King's College London

A new statistical model could help to address the age-old question of how to price non-physical, intangible goods like data, say scientists.

In a new study published in Physical Review Research, King’s mathematicians used a statistical physics framework using games of chance to evaluate the potential monetary value of these assets. They hope this might help lay the foundation for how companies dealing in data can fairly price their products.

Traditionally, the standard economic theory of how to price goods fails with non-physical objects like intellectual property and data.

As Dr Pierpaolo Vivo, author of the paper alongside Dr Alessia Annibale and PhD student Luca Gamberi, explains: “The general theory of supply and demand for objects balances how much of the item is available for purchase with how willing people are to buy it. Factoring in the cost of raw materials and labour to produce the object, you can determine a fair price”.

“The issue that economists face is that this standard theory does not work for intangible objects – which can be reproduced at scale without costs. If I were to sell ten computer chips, I would have to have enough raw materials and labour to create ten. If I sold a dataset, it could be copied and resold without effort, plus there will be no ‘wear and tear’ to bring the value down.”

This is a common problem for shops which offer discounts through programmes like supermarket loyalty cards, where price reductions on goods are pegged to how much the personal data they collect from individual card holders will be worth.

Determining the price for intangible assets is further complicated when the sale could directly affect the seller’s market advantage – such as when a data company sells information on what could be a good investment in the stock market to others.

Without a benchmark, it is difficult to predict that data’s monetary worth when it could both create a competitor and remove the seller’s ‘edge’. In response, many data companies or data valuation providers either develop narrow systems to ground the prices of niche types of data or provide a rule-of-thumb approach to satisfy customers but have little to do with the fundamental mechanisms that affect the price of the data.

To address this, Dr Vivo and team analysed the problem in the context of games of chance, such as poker and roulette – where there is an underlying random process, but some players may have extra information they use to their advantage.

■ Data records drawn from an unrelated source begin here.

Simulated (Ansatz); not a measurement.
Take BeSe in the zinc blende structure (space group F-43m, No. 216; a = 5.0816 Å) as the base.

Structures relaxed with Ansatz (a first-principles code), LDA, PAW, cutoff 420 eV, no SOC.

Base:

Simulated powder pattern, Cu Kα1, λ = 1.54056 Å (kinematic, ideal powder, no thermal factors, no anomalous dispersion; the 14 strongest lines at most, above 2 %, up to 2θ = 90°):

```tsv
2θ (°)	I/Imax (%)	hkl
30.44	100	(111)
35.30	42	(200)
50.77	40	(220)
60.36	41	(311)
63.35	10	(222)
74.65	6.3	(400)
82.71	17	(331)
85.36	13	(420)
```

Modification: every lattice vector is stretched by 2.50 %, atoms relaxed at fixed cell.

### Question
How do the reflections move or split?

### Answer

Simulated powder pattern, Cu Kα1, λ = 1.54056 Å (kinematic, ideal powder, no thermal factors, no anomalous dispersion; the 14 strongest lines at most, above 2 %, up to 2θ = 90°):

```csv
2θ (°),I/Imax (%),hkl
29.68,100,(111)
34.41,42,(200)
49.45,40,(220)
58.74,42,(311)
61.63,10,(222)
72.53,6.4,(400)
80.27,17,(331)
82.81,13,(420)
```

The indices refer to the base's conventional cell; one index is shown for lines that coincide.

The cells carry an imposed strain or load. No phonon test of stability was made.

“Players in a rigged game of roulette may suspect the dealer is not being fair, but unless they’ve recorded the outcomes of throws over a long period of time, they can’t use that information. If one player has it, they can build a mental map of how this bias might impact where the ball will fall, and bet on the most likely outcomes.

“If that player gives this information to the other competitors, their chance of winning goes down and they should be compensated for the loss.

“Using this idea, we have essentially been able to mathematically compute the fair price that these uninformed players should pay to offset the loss of edge the seller, before they sell their data.”

This scenario is known as ‘informational asymmetry’ – where not all the players are ignorant to the game being rigged and this information can be traded between the players to make the system fairer, or more advantageous to players in the know.

The application of this model is currently theoretical, but the roulette game can be used as an analogy for the financial market. The researchers suggest that the framework could determine the correct “equilibrium point” where sharing proprietary information creates a stronger competitor than yourself and could provide appropriate price scaling to compensate for lost competitive value.

“Ultimately, this is the first step in what we hope to be a general theory for how all data should be priced and get it to function just like the materials which shaped our understanding of money in the world.”